Solved – Do discriminative models overfit more than generative models

generative-modelsmachine learning

In an interview, the interviewer said that discriminative models tend to overfit more than generative models because they solve a more complex problem and hence consume more resources (or parameters) doing so. For definitions on discriminative and generative models, you can sse this post Generative vs. discriminative

I thought more parameters would lead to overfitting but here the logic is reversed. Any ideas?

Best Answer

This is a fun question as it provides good context for why the often used heuristic that more parameters $\implies$ more risk of overfitting is just that, a heuristic. To ground the discussion let's consider what is in some sense the simplest problem, binary classification. As a specific example we will take the canonical generative-discriminative pair, naive Bayes and logistic regression respectively. It is important we look at corresponding pairs in this way. Otherwise anything we have to say is going to be useless. We could certainly come up with extraordinarily flexible generative models (imagine replacing the factored conditional $p(x|y)$ in naive Bayes with something like delta functions) which will essentially always overfit.

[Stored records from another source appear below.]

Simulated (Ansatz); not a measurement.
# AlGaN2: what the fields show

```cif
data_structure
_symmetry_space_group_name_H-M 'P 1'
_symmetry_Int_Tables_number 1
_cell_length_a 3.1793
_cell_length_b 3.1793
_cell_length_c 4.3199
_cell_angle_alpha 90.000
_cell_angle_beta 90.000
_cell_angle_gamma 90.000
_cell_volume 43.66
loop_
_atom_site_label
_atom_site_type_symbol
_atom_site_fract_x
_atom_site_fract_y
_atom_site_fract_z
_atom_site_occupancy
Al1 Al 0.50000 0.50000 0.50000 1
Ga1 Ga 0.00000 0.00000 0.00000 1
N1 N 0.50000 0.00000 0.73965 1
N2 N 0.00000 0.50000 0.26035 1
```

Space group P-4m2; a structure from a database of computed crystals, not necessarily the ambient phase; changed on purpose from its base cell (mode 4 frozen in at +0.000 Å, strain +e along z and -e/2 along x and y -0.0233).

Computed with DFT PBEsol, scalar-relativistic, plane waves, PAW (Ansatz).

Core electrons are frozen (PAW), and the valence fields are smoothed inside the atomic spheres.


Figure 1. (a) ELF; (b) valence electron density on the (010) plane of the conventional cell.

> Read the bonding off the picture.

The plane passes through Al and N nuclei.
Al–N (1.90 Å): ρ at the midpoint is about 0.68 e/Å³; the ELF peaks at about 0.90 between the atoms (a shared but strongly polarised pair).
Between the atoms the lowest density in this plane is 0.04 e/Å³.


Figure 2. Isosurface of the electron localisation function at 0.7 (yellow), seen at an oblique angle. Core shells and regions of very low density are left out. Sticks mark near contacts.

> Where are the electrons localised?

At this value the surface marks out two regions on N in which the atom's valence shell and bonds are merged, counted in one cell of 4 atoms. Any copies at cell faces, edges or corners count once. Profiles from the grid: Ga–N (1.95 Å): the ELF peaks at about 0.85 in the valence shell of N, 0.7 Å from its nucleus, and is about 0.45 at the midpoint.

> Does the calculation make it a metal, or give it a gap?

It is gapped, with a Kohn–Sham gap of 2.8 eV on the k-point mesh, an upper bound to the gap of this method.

First we should define what we mean by overfitting. One useful definition of overfitting involves deriving tight probabilistic bounds on generalization error based on training set error and the type of classifiers we're using. In this case a relevant parameter is the VC dimension of the hypothesis class $H$ (the set of classifiers being used). Put simply the VC dimension of a hypothesis class is given by the largest set of examples such that for any possible labeling of that set, there exists an $h \in H$ which can label them in exactly that way. So given $m$ examples in a binary classification setting there are $2^m$ ways to label them. If there exists some set of $m$ example, and for each of the $2^m$ possible ways of labeling there is some $h \in H$ that labels them correctly, we can conclude $\text{VCdim}(H) \ge m$. Furthermore we say the set of $m$ points is shattered by $H$.

In turns out that naive Bayes and logistic regression both have the same VC dimension since they both classify examples in $n$ dimensions using an $n$ dimensional hyperplane. The VC dimension of an $n$ dimensional hyperplane is $n+1$. You can show this by upper-bounding the VC dimension using Randon's Theorem and then giving an example of a set of $n+1$ points which is shattered. Furthermore in this case our intuition from low dimensional examples generalizes to higher dimensions and we can make pretty pictures.

4 points in 2 dimensions can't be shattered with a line.

In this sense, both are equally likely to overfit because we'll generally get similar bounds on generalization. This also explain why 1 nearest neighbor is the king of overfitting, it has infinite VC dimension because it shatters every set of examples. This isn't the end of the story though.

Another useful way to formally define overfitting is based on obtaining generalization bounds in terms of the best predictor in the hypothesis class, i.e., the hypothesis we would all agree is best if we had an infinite number of examples. Here, things look different for the naive Bayes/logistic regression comparison. The first thing to note is that because of the way naive Bayes is parameterized (they need to specify valid conditionals, sum to 1, etc), we are not guaranteed to converge on the optimal linear classifier, even given an infinite number of examples. On the other hand, logistic regression will. So we can conclude that in fact the set of all naive Bayes classifiers is a proper subset of all logistic regression classifiers. This provides some evidence that indeed, naive Bayes classifiers may be less prone to overfit in this sense simply because they are less powerful/more constrained. Indeed this is the case. In short if we are performing classification in $n$ dimensional space, naive Bayes requires on the order of $O(\log n)$ samples to converge whp to the best naive Bayes classifier. Logistic regression requires on the order of $O(n)$. For a reference for this result see On Discriminative vs. Generative classifiers by Ng and Jordan.